The mizmar is traditionally known as a “horn” because of its trumpet-like sound and shape. Versions of the mizmar can be found throughout the Middle East. In Egypt, mizmars are usually played at either weddings or as an accompaniment to dancers. The breathing technique is special: air is inhaled through the nose and stored in the cheeks before being channeled into the mizmar. The word mizmar can also be used to refer to a group of two or three mizmar musicians who are accompanied by a bass drum ensemble.

As one effect of modernization, the instrument is now often made out of metal and not with the original apricot wood, which has transformed both the sound of music but as well the lives of the few remaining artisans who use traditional techniques to make this instrument. The mizmar is made from a single block of wood with a separate mouth-piece.

As said before, the mizmar is generally made out of apricot wood, although some recent makers have begun to use beech. The instrument is most commonly lathed by a specialized turner; the finger-holes are then pierced with standard sizes and dimensions. Since the mizmar is a complex instrument, the preparation of its component parts requires skill and precision, especially as parts of it are made of materials other than wood. These parts have different shapes, sizes and forms; the details are as follows:

The Double Reed: The mizmar’s reed is made from a desert plant the Bedouins call Hagna. Collected from the desert and left to dry, it is cut and formed into a double reed.
The Bocal: A tube of aluminium or copper to which the reed is affixed from above, fitted from below into a wooden pipe that attaches it to the upper opening of the mizmar. This pipe is known as the laseq (bocal).
The Pirouette: Small cylinder of wood or plastic with a hole in the middle affixed at the bottom of the reed to allow it to touch the tips of the musician’s lips while playing it. It prevents air from escaping from between the lips of the musician outside the tips of the reed, especially important in light of the fact that circular breathing, mentioned above, is used to play the mizmar.

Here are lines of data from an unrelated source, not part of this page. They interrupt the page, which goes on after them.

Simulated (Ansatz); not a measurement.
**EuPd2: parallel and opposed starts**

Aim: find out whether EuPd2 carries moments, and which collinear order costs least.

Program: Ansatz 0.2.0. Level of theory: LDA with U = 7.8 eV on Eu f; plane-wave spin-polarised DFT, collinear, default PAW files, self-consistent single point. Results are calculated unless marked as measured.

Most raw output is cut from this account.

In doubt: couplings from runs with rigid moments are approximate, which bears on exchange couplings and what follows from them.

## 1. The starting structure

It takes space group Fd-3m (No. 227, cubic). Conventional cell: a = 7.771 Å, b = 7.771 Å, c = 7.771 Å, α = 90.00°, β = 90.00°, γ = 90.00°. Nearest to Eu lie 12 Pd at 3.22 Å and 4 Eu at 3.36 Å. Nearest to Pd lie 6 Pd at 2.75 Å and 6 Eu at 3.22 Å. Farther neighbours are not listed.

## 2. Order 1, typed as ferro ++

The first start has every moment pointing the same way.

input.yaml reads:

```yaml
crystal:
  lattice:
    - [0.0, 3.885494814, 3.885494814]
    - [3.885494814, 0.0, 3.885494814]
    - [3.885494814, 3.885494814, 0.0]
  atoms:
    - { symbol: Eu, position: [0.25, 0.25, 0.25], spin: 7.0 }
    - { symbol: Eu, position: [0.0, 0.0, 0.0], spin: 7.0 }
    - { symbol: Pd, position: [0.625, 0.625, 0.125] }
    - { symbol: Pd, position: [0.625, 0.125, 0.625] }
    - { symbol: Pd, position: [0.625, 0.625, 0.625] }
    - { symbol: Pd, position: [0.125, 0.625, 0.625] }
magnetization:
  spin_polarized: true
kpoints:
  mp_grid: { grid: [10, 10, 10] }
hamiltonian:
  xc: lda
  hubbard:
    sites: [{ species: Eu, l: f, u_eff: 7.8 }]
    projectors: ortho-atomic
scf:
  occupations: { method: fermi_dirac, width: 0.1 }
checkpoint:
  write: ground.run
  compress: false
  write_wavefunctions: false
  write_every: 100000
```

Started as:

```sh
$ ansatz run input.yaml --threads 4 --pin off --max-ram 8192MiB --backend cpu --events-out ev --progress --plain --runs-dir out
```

There are four different sizes of mizmar in Egypt, in both length and width. Each produces a sound commensurate with the length and width of its pipe. The role of each of these sizes of mizmar is specific to the degree and nature of the sound made by each.

The sebss is the smallest mizmar. Its sound is the sharpest and most brilliant, and it is used to play main melodies. In contrast, the aba, the largest and deepest-sounding of the mizmars, is used to provide accompaniment to main themes and play melodic passages according to the traditions of mizmar musical ensembles.